The standard specifies several MAC constructions built on the lightweight block ciphers from Part 2. The most notable is a lightweight variant of CMAC (Cipher-based MAC), which uses a block cipher in CBC mode with a final encryption of the last block to prevent length-extension attacks. When instantiated with PRESENT-80 or CLEFIA-128, the resulting MAC provides 64-bit or 128-bit security respectively, matching the block size of the underlying cipher. The hardware overhead is minimal — the same cipher core is reused for both encryption and MAC computation.
Beyond block-cipher-based constructions, ISO/IEC 29192-6 includes dedicated MAC algorithms designed from scratch for lightweight operation. TBC-MAC (Tweakable Block Cipher MAC) uses a tweakable block cipher as its core primitive, providing built-in domain separation without additional state. LP-MAC (Lightweight Parallel MAC) is optimised for hardware parallelism, processing multiple message blocks simultaneously to achieve higher throughput than serial CBC-MAC designs. LP-MAC is particularly well-suited for high-speed sensor interfaces such as SPI or parallel buses.
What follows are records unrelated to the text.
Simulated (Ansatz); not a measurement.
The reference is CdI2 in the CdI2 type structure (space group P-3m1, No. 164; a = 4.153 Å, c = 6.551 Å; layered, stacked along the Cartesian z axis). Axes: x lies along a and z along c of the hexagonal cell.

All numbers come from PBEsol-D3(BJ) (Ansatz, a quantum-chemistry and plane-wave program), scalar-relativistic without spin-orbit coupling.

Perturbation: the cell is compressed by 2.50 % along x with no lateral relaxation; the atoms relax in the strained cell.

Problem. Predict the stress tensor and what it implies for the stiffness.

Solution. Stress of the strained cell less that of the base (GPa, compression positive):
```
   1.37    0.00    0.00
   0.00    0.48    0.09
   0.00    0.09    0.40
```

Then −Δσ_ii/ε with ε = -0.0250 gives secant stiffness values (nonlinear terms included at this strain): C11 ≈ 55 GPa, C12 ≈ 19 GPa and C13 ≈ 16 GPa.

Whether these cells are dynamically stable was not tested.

| MAC Algorithm | Core Primitive | Tag Size (bits) | Security Level | HW Gate Count | Parallelisable |
|---|---|---|---|---|---|
| CMAC-PRESENT-80 | PRESENT-80 block cipher | 64 | 64-bit | ~2 000 | No |
| CMAC-CLEFIA-128 | CLEFIA-128 block cipher | 128 | 128-bit | ~3 500 | No |
| TBC-MAC-64 | Tweakable block cipher | 64 | 64-bit | ~1 800 | No |
| TBC-MAC-128 | Tweakable block cipher | 128 | 128-bit | ~3 200 | No |
| LP-MAC-64 | Dedicated permutation | 64 | 64-bit | ~2 500 | Yes |
| LP-MAC-128 | Dedicated permutation | 128 | 128-bit | ~4 000 | Yes |
The standard allows MAC tags to be truncated to as few as 32 bits to reduce transmission overhead in bandwidth-constrained channels. However, truncation directly reduces the security level: an attacker attempting forgery needs only 2^(t/2) attempts for a t-bit tag on average due to birthday-bound effects. For a 32-bit tag, this is merely 2¹⁶ attempts — feasible for a determined attacker. The standard recommends a minimum tag length of 64 bits for most applications and 128 bits for high-security environments.
All MAC constructions in 29192-6 are deterministic: the same message and key always produce the same tag. To prevent replay attacks, the message must include a nonce (number-used-once) such as a monotonically increasing sequence number or a timestamp. The standard explicitly recommends that implementations enforce nonce uniqueness at the protocol level, and that the nonce be included in the MAC input. Failure to do so is one of the most common vulnerabilities in deployed IoT systems.